Among the many themes in Gabriel Marcel's Metaphysical Journal, he discusses feeling, experience, and the difference between them and thinking.
I am unable to say to a friend, “What you experience for that person is not, as you imagine, respectful friendship or disinterested curiosity; it is love,” unless there is a certain universal idea of love. (307)
Marcel goes on to say that the difference is “disinterestedness.” The paradox is that a feeling (friendship, love) is precisely not disinterested, and the objectivity and detachment of the disinterested perspective will always seem out of place. In fact, even one’s own reflective thought, in distancing itself from and objectifying a feeling, transposes feelings into ideas.

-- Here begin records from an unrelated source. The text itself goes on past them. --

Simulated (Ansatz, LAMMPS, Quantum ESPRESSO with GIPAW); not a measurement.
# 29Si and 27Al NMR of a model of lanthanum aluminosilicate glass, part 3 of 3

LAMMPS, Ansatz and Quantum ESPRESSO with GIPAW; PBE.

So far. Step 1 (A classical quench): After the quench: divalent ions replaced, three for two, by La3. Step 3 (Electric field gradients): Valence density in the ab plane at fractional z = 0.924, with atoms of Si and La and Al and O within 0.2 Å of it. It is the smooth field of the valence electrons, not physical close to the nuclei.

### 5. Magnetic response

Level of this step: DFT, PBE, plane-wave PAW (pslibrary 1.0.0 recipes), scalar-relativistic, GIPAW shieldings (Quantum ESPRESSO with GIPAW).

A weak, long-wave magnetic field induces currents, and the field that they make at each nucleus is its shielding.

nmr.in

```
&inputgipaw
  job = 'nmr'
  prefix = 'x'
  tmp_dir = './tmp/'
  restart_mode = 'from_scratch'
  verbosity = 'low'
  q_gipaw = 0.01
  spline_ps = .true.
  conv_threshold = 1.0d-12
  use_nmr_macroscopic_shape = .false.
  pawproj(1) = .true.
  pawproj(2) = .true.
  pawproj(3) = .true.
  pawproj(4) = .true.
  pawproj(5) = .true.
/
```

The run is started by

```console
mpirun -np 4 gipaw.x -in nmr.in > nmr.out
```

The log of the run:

Love, as a feeling (like any feeling), is not itself “transmittable,” that is, not translatable into symbols to be exchanged or mediated. That quality is what gives feelings their being (we can’t say ipseity, because that too transposes them into ideas).
The judgment of another’s feeling, and even the judgment of our own feelings, is guilty of paralogism. This paralogism occurs whenever being and thing are conflated, or thou and him/her, or feeling and idea. Marcel’s position makes it seem that whenever we judge or reflect on our own unreflected experience, we create paradox.
When I experience love, when I fall in love ("it will be in springtime..."), the feeling is unimpeachable, and more to the point, incorrigible. I live in that feeling, and its reality surrounds and fills every moment and space. When someone comes by and says, "well, you know, you did say this just last month, about that other person...," I immediately dismiss it, not because I judge this judgment to be incorrect (which it might be), but because the judgment itself is out of bounds.
Yet, we know, that is, we think in the cool light of the early morning of reason (when it's had a good strong cuppa and is ready to face the day), that indeed we can be wrong about the experience of love. In fact, thinking about it, we can come up with several ludicrous examples to make the point, leading us to exclaim, "oh, man! What was I thinking?!" when, of course, we precisely weren't thinking.
Marcel, to his great credit I think, does not resolve this paradox. He uses it to explore the gap between thought and faith (and the translation I have steadfastly uses thinking, not reason, which is interesting). He also seemed to take clairvoyance completely seriously.